A few years earlier, I had been amazed when my friend Greg’s mother had cycled 100 km to buy shoes! At the same time, my school results weren’t flying high, especially in history. And here I am, making a 900 km detour to visit a historic site…
I’m not the only one who changes over time; history itself evolves with new discoveries. And the one that took place here in Newfoundland is astonishing! Whatever Christopher Columbus may have said, the Genoese navigator didn’t discover a “New World”. Firstly, because the First Nations had already been living here for ages, but also because Scandinavian sailors established a colony in North America long before 1492. Ancient Scandinavian stories even describe the expeditions of Leif Eriksson. Is it true?
To prove these tales true, Norwegian explorer Helge Ingstad and his wife, archaeologist Anne Stine, set out in search of clues along the Newfoundland coastline. In 1960, they landed in a small, isolated community at the tip of the Great Northern Peninsula. And thanks to local resident George Decker, the couple found what they were looking for: “a group of grass-covered hummocks and ridges, suggestive of house ruins”.

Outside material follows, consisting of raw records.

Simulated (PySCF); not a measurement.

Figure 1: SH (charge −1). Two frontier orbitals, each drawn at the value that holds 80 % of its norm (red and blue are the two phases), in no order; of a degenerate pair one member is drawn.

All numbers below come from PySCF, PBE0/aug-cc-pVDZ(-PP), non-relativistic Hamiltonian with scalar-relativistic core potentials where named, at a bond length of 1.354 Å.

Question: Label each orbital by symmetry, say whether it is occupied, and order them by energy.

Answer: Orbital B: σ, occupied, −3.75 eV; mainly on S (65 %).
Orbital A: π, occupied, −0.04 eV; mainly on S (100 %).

After several years of archaeological excavations, the site became a National Historic Site of Canada in 1977, and the following year was declared a UNESCO World Heritage Site: “L’Anse aux Meadows is the first and only known site established by Vikings in North America and the earliest evidence of European settlement in the New World. As such, it is a unique milestone in the history of human migration and discovery.”
So, the legend was true! I don’t at all regret this detour along the west coast of Newfoundland.